Revue Starlight


Karen Aijo has always dreamed of becoming the Top Star in the Takarazuka theater troupe. When Karen’s childhood best friend, Hikari Kagura, transfers into the Seisho Music Academy, Karen finds herself drawn into the world of the Revue Starlight auditions, where there is more to gain and lose than just fame.

Revue Starlight was a show that kind of came out of nowhere that I didn’t expect to be so good during the summer 2018 anime season. When I first heard about it being based on a mobile game, I thought it was just going to be a typical idol anime franchise but with the twist that it’s focused on the all women theater troupe known as Takarazuka. The Takarazuka aspect did have me interested because I already had a curious interest in them due to their involvement with the live action Sailor Moon musicals, but I wasn’t expecting Revue Starlight to be as weird and surreal of a show as it was. Even now after I’ve seen it all, I’m still processing my thoughts on the show and I’m not entirely sure I understood everything or how I felt about all that happened. But it was definitely a show I really appreciated for it’s creativity and how much hard work the production staff and cast put into making it.



The show does start off as a typical slice of life show about these group of young girls who are auditioning to be part of a Takarazuka play known as Starlight. Each episode opens up with a focus on a different girl and what their situation is and explores their relationship with the other girls and the dreams. What gives the show it’s surreal feeling is how the conflicts the girls face get resolved. This involves the girls being selected by a bizarre talking giraffe that lives underneath the school that pits the girls in a magical sword duel that feels straight out of Revolutionary Girl Utena to determine who the Top Star will be. The series’s main focus is on the two lead girls, Hikari and Karen, who both have made a vow to become stars together. Karen always wants to get closer to Hikari but Hikari keeps pushing her away, as though she’s trying to keep Karen safe from a dark secret, but Karen never gives up on Hikari or their promise.

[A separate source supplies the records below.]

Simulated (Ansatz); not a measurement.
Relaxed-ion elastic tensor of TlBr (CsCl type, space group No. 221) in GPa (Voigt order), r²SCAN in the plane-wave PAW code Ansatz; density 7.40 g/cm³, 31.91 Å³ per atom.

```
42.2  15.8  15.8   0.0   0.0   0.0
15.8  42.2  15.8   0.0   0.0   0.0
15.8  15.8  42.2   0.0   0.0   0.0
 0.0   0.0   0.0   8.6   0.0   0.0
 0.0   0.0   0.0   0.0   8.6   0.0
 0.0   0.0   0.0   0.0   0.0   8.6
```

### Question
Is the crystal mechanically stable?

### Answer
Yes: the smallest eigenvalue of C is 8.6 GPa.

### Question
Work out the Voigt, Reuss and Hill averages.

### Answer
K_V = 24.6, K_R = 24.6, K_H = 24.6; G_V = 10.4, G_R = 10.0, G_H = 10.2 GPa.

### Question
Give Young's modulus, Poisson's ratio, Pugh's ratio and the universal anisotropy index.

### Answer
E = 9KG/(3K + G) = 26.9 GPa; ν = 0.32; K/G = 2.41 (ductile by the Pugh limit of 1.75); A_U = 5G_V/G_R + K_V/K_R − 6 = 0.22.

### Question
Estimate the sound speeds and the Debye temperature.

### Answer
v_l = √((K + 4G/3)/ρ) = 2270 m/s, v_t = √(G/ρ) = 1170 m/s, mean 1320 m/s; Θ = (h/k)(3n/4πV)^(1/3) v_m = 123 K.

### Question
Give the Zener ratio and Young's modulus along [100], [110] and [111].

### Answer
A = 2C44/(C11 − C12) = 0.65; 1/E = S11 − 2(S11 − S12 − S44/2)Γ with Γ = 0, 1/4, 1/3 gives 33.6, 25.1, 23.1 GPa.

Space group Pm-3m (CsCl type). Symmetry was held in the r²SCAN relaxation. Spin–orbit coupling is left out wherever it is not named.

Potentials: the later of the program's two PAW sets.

The other girls are equally engaging with their own issues and dreams. The most notable is Nana Daiba, nicknamed “Banana” by her friends due to her banana-like hairstyle. Nana treasures her time with the 99th Seisho Festival’s production of Starlight so much she will do everything she can to preserve her precious memories of it. I can’t spoil what happens but the extreme lengths she goes to do that will certainly be shocking when you finally see what happens. The problems the girls struggle with are easily relatable to anyone who’s struggled with wanting to fit in, jealousy, and even unhealthy obsessions. The show is always very raw and emotional with how it approaches these problems and that’s part of what makes the feelings so resonant with viewers, and I also appreciated the show didn’t shy away from it’s strong lesbian undertones between the girls.



Revue Starlight marks the directorial debut of Tomohiro Furukawa at the studio Kinema Citrus and is based on a cross-media franchise by Bushiroad that also includes a mobile game and a live action stage play adaptation. Kinema Citrus is made up of former animators from the world famous Studio Bones and Production I.G. Kinema Citrus is most famous for adapting Barakamon and the 2017 Crunchyroll Awards Anime of the Year winner, Made in Abyss. Tomohiro Furukawa was previously a student for legendary director Kunihiko Ikuhara of Utena fame, working as an animator for Penguindrum and most recently, Yuri Kuma Arashi. The influence Ikuhara ahs had on Furukawa is very obvious and you can see it in the surreal nature of the series and how the stage battles draw very clear influences from Utena and the giraffe feels like something straight out of Yuri Kuma Arashi.  Furuakawa has definitely earned the right to be referred to as Ikuhara’s successor. The show went through a lot of production struggles with a low animation budget, to the point where they had to use Twitter to recruit animation staff.



In spite of the production quality issues, the show always looked beautiful, with so much detail and unique, breathtaking animation shots. The finale especially stood out to me with how impressive it was. I also really enjoyed the music, and not just the catchy vocal songs that played during the duels, but the BGM was always very emotionally moving as well. The music is composed by Tatsuya Kato who had previously worked on Love Live Sunshine and the Free Iwatobi Swim Club franchise, among many other titles. This series really goes to show that even if you have a lot of production quality issues and a low budget, you can still turn out a beautiful creation if you put a lot of effort and passion into your work. This is the very definition of a “passion product.” If you’re looking for an anime that’s unique and different and has a compelling story and characters, I highly recommend Revue Starlight. Revue Starlight is such an incredible visionary work that reminds me of why the medium of anime is so special and I give it a five star rating. Revue Starlight is licensed by Sentai Filmworks and is currently available for streaming on HiDive.